Coffee is the new tea and is now part of our national culture. It’s embedded completely in our social lives and there has never been a better time to take advantage of an increasing appetite for good coffee.

If recent times have taught us anything, it is that we are incredibly resilient as a nation. Not only did we overcome adversity and come out the other side, we identified areas of optimism and opportunity. More people than ever before have decided to give up the rat race to go it alone to start their own business. You could be one of them.

Opening a café combines an opportunity to make your own way in life while providing a service we have all come to rely on. Serving delicious coffee in comfortable surroundings.

If you’re considering opening your own café, here’s how to go about it.

Planning and research

The more planning you do and the more research you undertake, the higher the chances of success. It’s the boring part of starting a business but it’s also the more important part.

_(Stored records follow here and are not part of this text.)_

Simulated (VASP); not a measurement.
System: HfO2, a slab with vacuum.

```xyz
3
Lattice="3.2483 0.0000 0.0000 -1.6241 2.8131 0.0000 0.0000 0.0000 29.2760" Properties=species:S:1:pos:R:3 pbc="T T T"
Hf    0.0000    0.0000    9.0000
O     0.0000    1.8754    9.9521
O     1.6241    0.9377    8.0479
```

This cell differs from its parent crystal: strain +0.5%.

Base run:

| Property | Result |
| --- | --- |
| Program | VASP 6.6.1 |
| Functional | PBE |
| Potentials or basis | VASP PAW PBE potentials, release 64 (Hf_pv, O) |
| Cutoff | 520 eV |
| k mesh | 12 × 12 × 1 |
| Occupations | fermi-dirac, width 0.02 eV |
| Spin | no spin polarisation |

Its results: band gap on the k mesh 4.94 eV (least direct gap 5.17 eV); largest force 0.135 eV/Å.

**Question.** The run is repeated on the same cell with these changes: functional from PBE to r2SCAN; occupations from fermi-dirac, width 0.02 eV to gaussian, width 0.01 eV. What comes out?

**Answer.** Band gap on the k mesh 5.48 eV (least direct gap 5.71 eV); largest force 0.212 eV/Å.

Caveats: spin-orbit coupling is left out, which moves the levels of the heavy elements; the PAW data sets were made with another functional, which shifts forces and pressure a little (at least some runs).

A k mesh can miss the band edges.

Plan your USP (Unique Selling Point) and come up with something that makes you stand out. Your USP can be anything you like, just make sure it’s something people want and cannot get anywhere else. The rest is up to you!

Research your local market, drinking habits, local competition, council plans for development in your area and whether there is room for another café.

The concept

Use your planning and research to devise a concept for your café. Will you go French bistro? Modern industrial? Laid back and relaxed? Will you have seating? Will it be grab and go? Will you serve food? Will you sell cakes and bakes?

All these decisions feed into the overall concept and will inform the premises, the décor, the fixtures and fittings and every aspect of your new business. Putting thought into these things early on should prevent any expensive reworking later!

The premises

Now you can look for premises. You should know how much space you’ll need, what type of customer you want to attract and the type of area that provides for both those things.

Now it’s time to identify suitable premises. Look at footfall, average age and wealth of local residents, look at the shops and restaurants around the premises. Do they fit your ideal customer? Is there sufficient footfall for passing trade? Is rent reasonable? Are there offices and other premises around to provide regular trade?

Setting up the business

You’ll need to set up a formal company, a limited company, partnership or whatever you like. Secure the domain name, set up a website, set up a business bank account, get an accountant, sort commercial insurance, work with the landlord and work with the council on any specific requirements they might have.

Don’t forget food hygiene, health and safety, fire and other requirements for commercial premises either!

Find suppliers

One core requirement for any successful café is the quality of the coffee. Find a good quality, reliable wholesale coffee supplier, someone like The Specialty Coffee Company offers a best price guarantee which is the kind of feature you want to look out for. Decide whether to make your own cakes or buy them in if you’re providing them, work out where you’re going to buy crockery, cups, coffee machines and all the myriad equipment you’ll need.

There will be an element of guesswork and optimism when talking volumes and coffee machine capacities but be cautiously optimistic. You can always scale back if you need to.

Systems for everything

Running your own café may look like a lot of work, and it is, but as a customer you only see the half of it. You may have to start early baking but you also need systems for managing stock and inventory, staff rotas, bookkeeping, ordering, reporting, people management and a lot of other tasks a small business owner needs to take care of.

Having as many systems in place as early as possible should make the entire process a lot easier.

Marketing your café

‘Build it and they will come’ may have worked for the Romans but it doesn’t work now. You need to market heavily in order to generate sufficient interest. Marketing is one part of running a business that starts before you even open your doors and never stops.

Use social media, press releases, your website, flyers, posters and every channel at your disposal to get the word out. The more work you put into marketing, the more people should know you’re there.

Opening the doors

Finally, after what seems like forever, long days and nights, lots and lots of paperwork and no little stress, it’s time to open the doors. Hopefully you have generated enough interest to begin seeing a regular trickle of customers.

Don’t expect hordes to begin with but if you got your premises right, the coffee right and you provide efficient service with a smile, everything else should fall into place!